There are American laws prohibiting aid to countries that engage in proliferation; these were invoked in the fall when Congress cut off aid to Pakistan. No one has noted that the biggest violator, Israel, remains above the law.

To the best of my knowledge, no newspaper or magazine has thought it important to find out how the people in the region feel about living under the shadow of Israeli nuclear weapons. Yet Baghdad’s nonexistent nuclear arsenal is now mentioned as a justification for war.

When the guns are silent, millions will mourn the dead and walk the ruins knowing that the only country in the world without declared boundaries is next door and armed with nuclear weapons.

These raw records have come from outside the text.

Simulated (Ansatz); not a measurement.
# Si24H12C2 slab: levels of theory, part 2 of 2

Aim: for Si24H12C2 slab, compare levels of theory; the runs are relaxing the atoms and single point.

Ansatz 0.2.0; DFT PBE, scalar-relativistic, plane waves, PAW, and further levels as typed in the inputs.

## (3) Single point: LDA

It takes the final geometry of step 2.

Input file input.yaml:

6) Finally, in the news coverage of this crisis there has been no discussion about the meaning and uses of America’s much-invoked but suddenly forgotten “strategic alliance” with Israel. More than $60 billion worth of U.S. aid went into the making of the world’s third-strongest military, all of it justified on the ground that Israel was our “strategic ally” in the Middle East.

At the outset of the gulf crisis, Washington requested Israel to please do nothing, and Israel complied. In gratitude, President Bush has promised significant increases in Israel’s military aid. Whatever the merit of Israel’s case for more arms, we have in this instance a historically unique possibility for a revolutionary redefinition of strategic and alli ance. This merits at least some discussion.